I’d expected rain but it didn’t come. It was blustery but I like that. It is real, alive. The wind buffets me along, dragging and pushing. Come on, it says, waken up, feel the power of me. Come on. And the sea takes its cue, crashing and pounding. It is good to be part of it, blown about in the same way. The same jetsam. Part and parcel of the same experience. It erodes the me, the personal. I like that.
Two hours. Two hours before we have to go. So I said I do some work. What kind of work? he asked. Oh, admin and stuff. You know, emails. Is it work? Is it proper work? It oils the wheels. I feel like I am doing something in the real world. It is recognisable as work. I sit at my computer. I send stuff. I do figures, my accounts. All the peripheral stuff. It isn’t hard, it isn’t physical, it isn’t creative. It is merely about dealing with things. Ordering. Sorting out. Making room, making space for the real work. And yet that real work doesn’t bring me an income.

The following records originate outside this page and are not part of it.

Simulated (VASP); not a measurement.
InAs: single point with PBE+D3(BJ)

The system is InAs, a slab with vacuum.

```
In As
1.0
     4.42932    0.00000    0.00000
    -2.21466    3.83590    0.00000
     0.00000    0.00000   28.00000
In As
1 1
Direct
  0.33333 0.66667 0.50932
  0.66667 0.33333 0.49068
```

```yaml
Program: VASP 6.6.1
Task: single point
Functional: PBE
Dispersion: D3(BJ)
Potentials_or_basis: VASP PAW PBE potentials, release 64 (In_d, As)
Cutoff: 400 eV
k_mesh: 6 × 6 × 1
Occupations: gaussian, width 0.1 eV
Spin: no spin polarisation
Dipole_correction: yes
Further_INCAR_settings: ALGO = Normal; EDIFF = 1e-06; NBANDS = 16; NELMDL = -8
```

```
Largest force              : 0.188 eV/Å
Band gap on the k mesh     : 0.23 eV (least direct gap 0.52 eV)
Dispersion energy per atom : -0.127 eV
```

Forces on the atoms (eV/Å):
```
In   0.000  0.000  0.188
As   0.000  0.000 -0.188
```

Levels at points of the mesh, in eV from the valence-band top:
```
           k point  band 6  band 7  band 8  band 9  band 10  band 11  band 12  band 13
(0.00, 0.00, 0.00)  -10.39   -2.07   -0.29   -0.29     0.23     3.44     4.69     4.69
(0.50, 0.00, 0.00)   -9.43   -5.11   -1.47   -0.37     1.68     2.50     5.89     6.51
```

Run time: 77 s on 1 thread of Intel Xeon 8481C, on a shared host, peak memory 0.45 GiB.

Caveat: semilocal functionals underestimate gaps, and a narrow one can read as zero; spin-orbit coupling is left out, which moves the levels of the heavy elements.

Can we talk over coffee tomorrow? I asked him. Of course, he said. A seminar. I need to air it, this realisation. No, it isn’t a realisation, not really, more a question. Is it alright? Is it alright that I don’t make money from my art? What a question? And am I asking him or myself. We have enough he will say. And we do, though my voices would say, how much is enough. Is it alright to labour over something that brings no monetary reward? I want to ask them, all those artists how they feel about this. Does it eat into their sense of self? Do they feel less worthy than others whose labour is rewarded financially? Oh, people say, it must be lovely to have a talent. Look at me I have none. Except, except your innate ability to command a high salary. Something that makes them potent, notable in our society. I feel shame sometimes. I bring in so little and every penny that I do earn is noted, felt. Others make it seem easy, they are laissez-faire about it. Confident.
It’s not a moaning, it’s more about trying to make sense of it all. I haven’t been brought up to value work for work sake. For that is what this is. Just that. A need to make, to communicate, to perform, to feed my soul. A need to make work that unsettles, challenges, steps out of the banal, the ordinary. And yet, what is it? Who is it for? Does that matter? Ostensibly it is for me. It has to be. But it is the doing of it, the performing of it that seems to matter, much more, much much more than the result. I am paraphrasing what they said on the radio about graffiti artists. They are making their mark, scenting the ground, like dogs. I’ve been here. I was here. Is that all it is? An ego trip. I recognise my need, my urge to perform, but it is also about seeing, feeling myself in a place. Being present. Being present in silence. It is interesting this. I am invisible but it is a potent invisibility for people are energetically not engaging with me. Like the girl in Baron’s Court. It’s like an ironing out. Even at this ripe age, trying to find out what I believe. A making sense.
A gaggle of students outside the Why Not? club. Before that two girls all in black walking along the Prom. Large girls, tall. One with a hole in her tights, at the top of her thigh. Rubbing together as she walked. Even in the dark I could see the skin squeezing out. A fleshy circle of white. Noise outside the Why Not? club. A girl’s voice calling, Keeley! And halfway down Great Darkgate Street a couple rowing. You told me to fuck off, so I’m fucking off, he is saying. I’m sorreeeee, she replies, her cardigan slipping down off her shoulder, voice slurring. You’re responsible for how your treat me,yeh? he replies. I dodge the vomit on the pavement. Three instalments. I don’t need to shut off my nose for I still cannot smell anything.
You smell nice, he says when I go in to wake him up. Do I? I say.
We’ve begun the last film. I shall miss them, they’ve brought me joy, laughter and encounters with new worlds, stories and ideas. This one, The Light Between Oceans, is a beauty. Schmaltzy, of course, as one would expect with DreamWorks but well done, so far. Michael Fassbinder is a pleasure to watch, as is the actress who plays Isobel.
7.03 and it is still pitch. Ho hum. Such is the onset of winter. The leaves are gorgeous though, such colours. Such colours.